There is more to Corsica than what you saw in Tamasha.
Suddenly, as it happens every time I visit a fort, I find I have stepped into the past. Only this time, along with the clashing of swords and booming of canons I can hear words in foreign tongues. And the sound of the sea, of course, which forms a backdrop to it all, as it crashes against the rocks and retreats with a swish only to come crashing again.
The Citadel, which I am exploring, is an old fortification set high above the Mediterranean Sea. It forms an eye-catching backdrop to the seaside town of Bonifacio, in the southern tip of Corsica.
While Bonifacio, which came into existence in the 9th century, is today a happy tourist haven, with shops and eateries and opportunities to play golf or go sailing, the Citadel is a formidable testimony to history and its ever-changing stories.
The Citadel can be reached by two routes. We have taken the easier one, as the sun is warm and the day is not long enough to take in the steep climb up the 70 metre slope. The drive up takes a few minutes, and is well worth the fee for using the road. The more adventurous, however, climb the St Roch steps, but get some stunning views en route to make them forget the ache in their legs. I was told a tourist toy train also runs in summer and seats cost 5 euros each, but it was too early in the year yet. The early inhabitants used a drawbridge, its mechanism is still in working condition. Operated by weights and pulleys that were installed in 1598, the Porte de France stands testimony to man’s mechanical mind.

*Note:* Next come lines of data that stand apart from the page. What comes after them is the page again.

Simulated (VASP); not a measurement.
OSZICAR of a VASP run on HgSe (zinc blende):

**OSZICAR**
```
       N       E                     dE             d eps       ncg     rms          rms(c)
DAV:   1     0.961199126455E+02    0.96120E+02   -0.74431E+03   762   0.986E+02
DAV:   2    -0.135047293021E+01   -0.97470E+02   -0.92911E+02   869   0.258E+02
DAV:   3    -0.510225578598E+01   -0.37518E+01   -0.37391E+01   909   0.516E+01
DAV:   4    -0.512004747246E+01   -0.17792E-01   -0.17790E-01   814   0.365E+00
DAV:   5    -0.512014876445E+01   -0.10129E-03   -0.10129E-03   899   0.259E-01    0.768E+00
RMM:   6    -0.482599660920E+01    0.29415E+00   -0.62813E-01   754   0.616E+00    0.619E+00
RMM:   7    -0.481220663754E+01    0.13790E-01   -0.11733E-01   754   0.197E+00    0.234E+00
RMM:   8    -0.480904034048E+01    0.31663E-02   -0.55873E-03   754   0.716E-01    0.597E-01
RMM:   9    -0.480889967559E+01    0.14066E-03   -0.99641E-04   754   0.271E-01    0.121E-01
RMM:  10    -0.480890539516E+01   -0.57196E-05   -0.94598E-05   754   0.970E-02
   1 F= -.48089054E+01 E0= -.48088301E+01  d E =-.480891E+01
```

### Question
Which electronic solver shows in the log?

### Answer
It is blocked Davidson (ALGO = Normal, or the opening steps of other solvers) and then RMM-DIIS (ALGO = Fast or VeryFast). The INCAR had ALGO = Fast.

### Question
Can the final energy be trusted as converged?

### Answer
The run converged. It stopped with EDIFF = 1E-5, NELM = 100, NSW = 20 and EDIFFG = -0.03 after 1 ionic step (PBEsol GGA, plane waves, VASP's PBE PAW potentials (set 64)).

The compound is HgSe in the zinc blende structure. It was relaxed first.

The Citadel is quite unlike Indian forts. Past and present mingle here, and as I walk along the cobbled streets, my heels ring out loud and clear, marking every step. Pretty shops line the streets, selling food, ice creams and the boutiques are enticingly decked out with colourful bric a brac and holiday wear. It is a feature that marks many of the historic villages set away from the towns and cities, and is perhaps a way of ensuring they remain alive and vibrant with tourist traffic. Of course, I steer carefully away from the shops; though there are some pretty finds to be discovered, the prices could be a real setback. Incidentally, the coral in these parts is a rich, ruby red. Dodging tourists crowding the shops, I try to reach the wall of the fort. The view beyond beckons. The sea is a silken blue cloth of gold shimmering in the sun. Far away, I can see the Italian coast.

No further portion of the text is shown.